So much about the Mumbai tragedy was traumatic — from its excruciatingly long duration and cruel fixation on soft targets, to its ruthless efficiency and chillingly novel approach. Some Indians describe it as their 9/11.
One decade later, the Mumbai attacks continue to cast a long shadow over India — and the world.
The negotiations focused on Kashmir — the territorial dispute at the heart of India-Pakistan tensions.
Additionally, the Mumbai attacks intensified the anti-Muslim and anti-Pakistan rhetoric often heard in India during electoral campaigns — and which the current ruling party, the Hindu nationalist BJP, may use to rally its base in advance of elections next year.
Mumbai also exposed India’s sea-based security vulnerabilities, prompting New Delhi to step up maritime security enhancements that now constitute a major component of its overall military modernization effort.
These maritime modernization efforts don’t only address sea-based security vulnerabilities. They also help further two key Indian strategic objectives: Keeping pace with rival China’s growing maritime power, and pursuing and protecting sea-based energy assets.

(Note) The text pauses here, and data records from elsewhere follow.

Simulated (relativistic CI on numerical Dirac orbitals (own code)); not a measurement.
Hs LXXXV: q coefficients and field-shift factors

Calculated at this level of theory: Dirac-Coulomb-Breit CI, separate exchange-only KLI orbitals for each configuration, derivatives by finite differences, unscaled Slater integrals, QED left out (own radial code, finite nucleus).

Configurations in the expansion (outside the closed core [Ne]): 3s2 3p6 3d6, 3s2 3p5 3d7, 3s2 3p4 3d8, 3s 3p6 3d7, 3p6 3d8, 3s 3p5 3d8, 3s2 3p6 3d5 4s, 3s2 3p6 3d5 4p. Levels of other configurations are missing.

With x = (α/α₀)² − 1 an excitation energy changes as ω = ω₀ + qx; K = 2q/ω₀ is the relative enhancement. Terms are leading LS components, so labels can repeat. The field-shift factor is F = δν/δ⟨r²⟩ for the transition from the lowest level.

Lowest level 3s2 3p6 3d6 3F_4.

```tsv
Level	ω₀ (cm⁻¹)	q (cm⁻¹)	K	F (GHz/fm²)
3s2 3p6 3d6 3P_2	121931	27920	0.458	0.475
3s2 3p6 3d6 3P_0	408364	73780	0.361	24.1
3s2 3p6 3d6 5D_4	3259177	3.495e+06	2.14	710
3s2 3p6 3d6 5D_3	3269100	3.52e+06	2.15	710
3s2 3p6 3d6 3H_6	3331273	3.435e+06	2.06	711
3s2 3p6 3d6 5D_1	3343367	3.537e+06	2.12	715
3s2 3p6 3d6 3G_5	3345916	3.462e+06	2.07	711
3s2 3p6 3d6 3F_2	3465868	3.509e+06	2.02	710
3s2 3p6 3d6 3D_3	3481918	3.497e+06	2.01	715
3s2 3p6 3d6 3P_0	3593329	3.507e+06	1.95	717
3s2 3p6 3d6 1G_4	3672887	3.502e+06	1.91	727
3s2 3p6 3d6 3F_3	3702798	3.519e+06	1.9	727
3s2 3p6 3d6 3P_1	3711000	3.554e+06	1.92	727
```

In 2013, militants stormed a shopping mall in Nairobi and bombers targeted the Boston Marathon. In 2015, gunmen besieged a concert hall, a sports stadium, and restaurants in Paris. And in 2016, assailants attacked the airport and a metro station in Brussels, and jihadists attacked a cafe in Dhaka. Additionally, potential Mumbai-style attacks in Copenhagen and Madrid were foiled in 2009 and 2015, respectively.
Still, anticipating Mumbai-inspired attacks doesn’t mean they’ll be averted, and especially when they involve simple weaponry and can exploit the open access afforded by major cities in the West and beyond.
Perhaps the biggest legacy of Mumbai is plain fear. No matter where in a city one may be — relaxing at the beach, taking in a ball game or concert, strolling on a downtown boulevard, sitting in a café, arriving at the airport — you can never assume you’re safe. In the post-Mumbai era, these venues have all been attacked — and could be again.
Fortunately, al-Qaeda and especially ISIS, the most potent practitioners of these Mumbai-modeled attacks, have become shadows of their former selves. Still, any ragtag group of unaffiliated radicals can easily muster the capacity to wreak havoc with handguns, crude bombs, or even vehicles — and in cities far from the one that spawned such a tragic precedent 10 years ago.